Research

Exploring Mars’ Ancient Climate: Insights from Devon Island Fieldwork

November 11, 2024
BY PENNY MOLLOY

Mars, as we know it today, is a cold and dry world. Water is locked away as ice at the poles or
hidden in the planet’s subsurface. Yet, etched into the southern highlands of Mars are valley
networks that tell a different story—a time when liquid water may have flowed across its surface.
How could liquid water have persisted on early Mars, given its harsh, frigid climate? 

Simona_Ruso

     Simona Ruso

Simona Ruso, M.Sc., Ph.D. Candidate in the Department of Earth Sciences and the Institute for Earth and Space Exploration, and her research team are tackling this mystery by exploring an intriguing hypothesis: some Martian valley networks may have been carved by meltwater flowing beneath ice sheets, in a process similar to how subglacial meltwater channels form on Earth.

Subglacial meltwater channels are pathways carved by pressurized water flowing beneath glaciers. These channels are common in glaciated regions on Earth, such as Greenland or Antarctica, and are formed as the immense weight of ice causes meltwater to move and erode the underlying rock. This process creates unique landforms that resemble the valleys observed on Mars, making them valuable analogues for understanding Martian landscapes.

To investigate these Martian valleys, Ruso’s team conducted fieldwork on Devon Island in Nunavut, Canada. This remote Arctic island, situated above the Arctic Circle, offers an ideal terrestrial analogue for Mars. Its barren, rugged terrain and glacial features mirror the
landscapes hypothesized on the Red Planet.

Fieldwork expeditions in the summers of 2022 and 2024 brought the researchers to this harsh yet stunning environment. Despite the challenges of Arctic living—freezing winds, isolation, and logistical hurdles—Devon Island provides invaluable insights. The team explored glacier-fed
rivers, marveled at the vibrant purple saxifrage, and immersed themselves in their study of
subglacial meltwater channels.

“Fieldwork allows you to fully grasp the intricacies of your study area,” says Ruso. “It’s an
irreplaceable component of Earth Sciences, offering experiences that go beyond the textbook.
Plus, it sharpens leadership, collaboration, and problem-solving skills.”

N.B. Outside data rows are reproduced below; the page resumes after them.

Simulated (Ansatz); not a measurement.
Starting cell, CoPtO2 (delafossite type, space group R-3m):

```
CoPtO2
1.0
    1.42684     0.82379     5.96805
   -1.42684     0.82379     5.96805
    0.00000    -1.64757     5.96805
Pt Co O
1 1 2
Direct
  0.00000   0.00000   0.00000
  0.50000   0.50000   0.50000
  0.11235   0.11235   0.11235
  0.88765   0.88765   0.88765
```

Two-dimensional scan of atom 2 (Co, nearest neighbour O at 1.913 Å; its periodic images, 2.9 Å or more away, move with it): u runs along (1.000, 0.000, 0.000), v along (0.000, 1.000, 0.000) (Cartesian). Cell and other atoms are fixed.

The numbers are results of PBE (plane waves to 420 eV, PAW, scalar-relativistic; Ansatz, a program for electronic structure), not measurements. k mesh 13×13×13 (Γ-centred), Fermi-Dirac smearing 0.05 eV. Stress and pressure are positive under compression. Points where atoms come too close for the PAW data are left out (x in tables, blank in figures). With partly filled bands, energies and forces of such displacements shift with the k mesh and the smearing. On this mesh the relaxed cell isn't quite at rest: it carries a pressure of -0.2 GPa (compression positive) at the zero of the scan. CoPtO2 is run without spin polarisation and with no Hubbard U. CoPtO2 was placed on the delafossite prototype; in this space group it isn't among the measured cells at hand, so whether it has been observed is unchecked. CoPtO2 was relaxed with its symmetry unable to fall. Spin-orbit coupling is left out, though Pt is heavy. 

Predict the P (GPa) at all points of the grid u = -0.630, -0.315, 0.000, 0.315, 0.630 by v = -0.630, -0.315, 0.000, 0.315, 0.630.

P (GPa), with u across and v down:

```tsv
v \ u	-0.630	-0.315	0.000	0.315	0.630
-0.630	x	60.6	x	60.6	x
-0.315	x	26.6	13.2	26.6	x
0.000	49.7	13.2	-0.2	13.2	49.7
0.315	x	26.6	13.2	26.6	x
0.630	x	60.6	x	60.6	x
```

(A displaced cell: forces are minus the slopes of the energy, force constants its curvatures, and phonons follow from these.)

Through this hands-on research, Western’s scientists are not only advancing our understanding
of early Martian climate but also inspiring the next generation of Earth and planetary scientists.
Western University’s Earth Sciences department offers students the chance to gain firsthand
experience through fieldwork-based courses. From studying ancient rocks to exploring Arctic
landscapes, students learn by doing—an approach that fosters deeper understanding and
builds skills essential for research and beyond.

For Ruso, fieldwork isn’t just about gathering data; it’s about personal and professional growth.
“The best way to learn is to do,” she says. “And fieldwork is the best way to do!"